From the Rehearsal Studio to the Auditorium of the Palais Garnier
    "I am deeply grateful that the two men who were directly responsible for the Paris Opéra Ballet - the interim Directors of the Dance Eugene Polyakov and Patrice Bart, both of whom had reached the top of their profession as dancers before becoming ballet masters, choreographers, and directors - were most gracious and welcoming to me and expressed sincere interest in my work. I felt truly fortunate indeed."
     To accompany his drawings on the dance, Roseman wrote about his work at the Paris Opéra. The artist provides information on the history of the Paris Opéra and its important contribution to the development of Romantic and classical ballet. In Roseman's text he speaks about his passion for drawing, his working methods and thoughts on art, and his love for the dance. The following are excerpts from Roseman's journal.
    "My interest in the dance is neither to illustrate the story of a ballet nor to depict dancers in repose or readying for a performance. For me the subject of the dance is the dancer dancing. Stimulated by the athleticism and sensuality of the dance, I am interested in the dancer's emotive use of movement as a means of personal expression."
    "A series of benches with high backs and sides formed the boundary of the rehearsal studio, save for the long, mirrored wall down front. The benches, constructed of light-colored wood, added a warm element to the austere studio interior. The backs of the benches formed the inner wall of the corridor from where I had entered the Salle Petipa. The benches, which were spaced sufficiently apart to provide narrow passageways from the corridor into the studio, could seat three to four people. For all the available seating in the studio, it might seem curious that most of the dancers sat on the floor. But then, I sometimes work on the floor, such as when I unroll a large bolt of canvas to cut into segments to staple onto wooden stretchers before preparing the raw canvas with glue sizing and coats of primer.

    "The following afternoon, as I entered the stage door and approached the reception desk, the concierge with a wave of recognition motioned me to continue on. Retracing my footsteps down the long corridor, I  thought of Genia and Patti's warm welcome the day before and having begun drawing the dance at the Paris Opéra. I continued up the elevator; past the round windows with the lyre motifs and the panoramic views of Paris; across the rooftop walkway with its picture windows, where again I glanced out at the sculpture group on the rooftop; through doors and hallways and up more flights of stairs to the Salle Petipa. I arrived early to settle into my place well before the rehearsal was to begin. I met a few dancers on their way to the studio and was appreciative of their smiles acknowledging me as they rushed along.

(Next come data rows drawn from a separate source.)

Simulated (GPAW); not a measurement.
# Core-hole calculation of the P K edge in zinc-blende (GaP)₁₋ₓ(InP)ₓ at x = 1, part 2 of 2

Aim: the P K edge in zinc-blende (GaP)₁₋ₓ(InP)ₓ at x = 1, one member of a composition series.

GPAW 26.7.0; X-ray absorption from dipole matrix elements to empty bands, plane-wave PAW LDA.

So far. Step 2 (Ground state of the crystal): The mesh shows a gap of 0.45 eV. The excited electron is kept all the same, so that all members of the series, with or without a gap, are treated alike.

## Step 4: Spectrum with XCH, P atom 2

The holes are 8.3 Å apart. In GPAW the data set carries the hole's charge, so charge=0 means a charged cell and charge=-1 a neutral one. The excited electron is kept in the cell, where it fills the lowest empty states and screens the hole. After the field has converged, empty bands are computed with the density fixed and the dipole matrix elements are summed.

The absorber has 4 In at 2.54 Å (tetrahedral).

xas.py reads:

    "Patrice expressed enthusiasm for my work and said: 'After drawing in theatres and opera houses in America, being at the Paris Opéra will seem somewhat familiar, but with a French flavor.' We both smiled. Patrice told me where in the building the ballet schedules were posted and that I should check the schedules for rehearsal times and studios. He mentioned the upcoming dress rehearsals in the auditorium, where the dancers would be in costume and I would have the opportunity to draw during the full run of the ballet. 'But you know all that,' he added with a smile and concluded saying that I should not hesitate to come to him or Genia with any questions. I expressed my sincere appreciation to Patrice for his, Genia's, and Patti's warm welcome and said that I was very excited to be drawing the dance at the Paris Opéra."
You are cordially invited to visit
Palais Garnier: View of the cupola, which rests on a neoclassical base with round windows adorned with a lyre motif. To the left, on the flytower apex, stands a statue of Apollo holding aloft a golden lyre. Photo © Ronald Davis
    "The ballet master clapped his hands to signal the rehearsal to begin. Once again, applying pencil to paper and with growing acquaintance of the dancers and the choreography, I was inspired by the music and the dance to draw."
1. Stanley Roseman - Dessins sur la Danse à l'Opéra de Paris - Drawings on the Dance at the Paris Opéra
   (text in French and English), (Paris: Bibliothèque Nationale de France, 1996), p. 11.
2. Ibid., p. 11.
3. Ibid., pp. 13, 14.
    '' 'But this is the Paris Opéra,' I thought, impressed by the institution's centuries of tradition and cultural history dating back to the reign of Louis XIV and the Sun King's founding of the Royal Academy of Dance (1661) and the Royal Academy of Music (1669). 'But this is the Paris Opéra,' I thought as I stood at the reception desk while the concierge busily sorted and placed mail into open mail boxes in a wooden partition behind the desk and inscribed names of mail recipients on a message board. 'But this is the Paris Opéra,' I thought as I glanced at my reflection in the mirror-paneled wall opposite the reception desk and held tight my brown leather attaché case which had been my father's and now contained my drawing book, extra folios of drawing paper, and numerous graphite pencils, sharpened and ready for use.
My First Days of Drawing the Dance at the Paris Opéra
An Audience with Pope John Paul II
An Invitation to Draw at the Metropolitan Opera
On Portraiture
    "The cupola impressed me as it had the day before - the massive iron girders arching high above me, the raked dance floor, the grand piano, the mirrored wall, the benches arranged in a semi-circle on the perimeter of the dance floor, and the dance bars identifying the great, domed space as a dance studio - that is, a dance studio in the Paris Opéra.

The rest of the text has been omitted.